When Rivers Were Trails oscillates between historical context and personal choice, placing the player within an abstracted, yet powerful position of a person who lived through travelling a vast landscape with survival as the goal.
Without a Goal
Interstellar Illusions (2022) by Jamaican-Canadian artist Adrienne Matheuszik and Belly of the Whale (2018-ongoing) by Chinese, Toronto-based artist Xuan Ye, are both exploratory 3D digital spaces built without a goal for players.
Considering games without goals, Jesper Juul writes in Without a goal: On open and expressive games, that:
[often] video games are goal-oriented, rule-based activities, where players find enjoyment in working towards it… Goals provide a sense of direction and set up challenges for players to face… (but) Removing or making [goals] optional, can make new types of player experience6.
Rather than moving through digital space with a distinct aim, these works operate as expressive and metaphorical landscapes. Of course, there are still ‘rules’ to goalless games including the limitations and requirements of navigation, or the boundaries of set pathways. But, these games create meaning through the artist’s construction of the virtual world and the immersive player experience.
For Interstellar Illusions, Matheuszik invites viewers to wander a fictional and abandoned extra-terrestrial planetary resort located on ProximaB. The resort offers a ‘Kubrickesque’ feel, with a high level of symmetry in a series of maze-like corridors and hallways. Portals lead to hotel suites and a poolside lounge built within the vista of rough alien terrain and expansive celestial skyscapes.
Inspired by the recent and real possibility of space travel and tourism, Matheuszik is interested in addressing themes of colonialism, exploitation, and consumption by speculating on how humans might approach inhabiting ‘new’ planets.
Would humans create new systems and realities if offered a fresh start? Or, will extra-terrestrial exploration result in extensions of existing models of colonization as it currently exists within the Earth-based, human experience?
Matheuszik’s practice addresses colonial oppression by retelling histories through a science fiction lens in order to reimagine postcolonial realities.
Her work floats through ideas and possibility, but ultimately, Interstellar Illusions creates a world in parallel to our own, where a planet’s life sustaining resources are used, abused, and abandoned.
Next, Belly of the Whale by Xuan Ye. Originally built as an immersive VR experience in combination with a real-time EEG, brainwave sensing headset, custom software, and surround-sound. For THERE IS NO CENTRE, Belly of the Whale has been converted into an in-browser experience.
Taking place on a commercial cruise ship, viewers explore decks and rooms, leaving a ghostly white trail as they walk – this is a real-time visualization of each travelled path. The trails remain present for all subsequent visitors to see for the duration of the exhibition. As more visitors explore the piece, more pathways appear, eventually consuming the ship in a fog of captured movement.

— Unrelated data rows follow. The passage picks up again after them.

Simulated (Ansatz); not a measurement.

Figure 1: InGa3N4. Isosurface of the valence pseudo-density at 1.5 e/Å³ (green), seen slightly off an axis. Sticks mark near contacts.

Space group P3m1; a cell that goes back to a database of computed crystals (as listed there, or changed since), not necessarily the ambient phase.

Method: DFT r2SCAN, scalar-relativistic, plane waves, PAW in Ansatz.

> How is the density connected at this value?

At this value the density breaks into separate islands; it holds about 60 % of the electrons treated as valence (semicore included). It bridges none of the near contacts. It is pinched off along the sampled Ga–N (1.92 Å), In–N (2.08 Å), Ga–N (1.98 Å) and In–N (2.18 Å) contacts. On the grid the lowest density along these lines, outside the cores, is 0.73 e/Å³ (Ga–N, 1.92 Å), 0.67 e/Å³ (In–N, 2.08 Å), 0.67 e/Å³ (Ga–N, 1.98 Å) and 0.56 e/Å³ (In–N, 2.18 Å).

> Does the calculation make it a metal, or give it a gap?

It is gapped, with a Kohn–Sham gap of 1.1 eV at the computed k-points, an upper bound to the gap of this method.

These trails are a form of data visualization, collected to illustrate an individual player’s route of exploration.
In tracking the personalized movement, Ye builds a spatial metaphor for referencing an invisible undertone present in all data collection efforts; surveillance capitalism.
Harvard professor Dr. Shoshana Zuboff defines this term as:
The unilateral claiming of private human experience as free raw material for translation into behavioural data… (to be) computed and packaged as products, and sold into futures markets.7
In Belly of the Whale, viewers will leave evidence of their exploration. The work is interested in exposing the insidious quality that data collection and surveillance has in both IRL and digital contexts. (I wonder–will data collection have an impact on future art exhibitions?)
Phygials in Space
The term “phygial” describes the blending of digital and physical experiences or objects8. Two works in THERE IS NO CENTRE oscillate between the digital and the analogue in both their concept and execution.
Thoreau Bakker’s VR Cat (2018-revisited in 2022) is a gamified 3D sculpture.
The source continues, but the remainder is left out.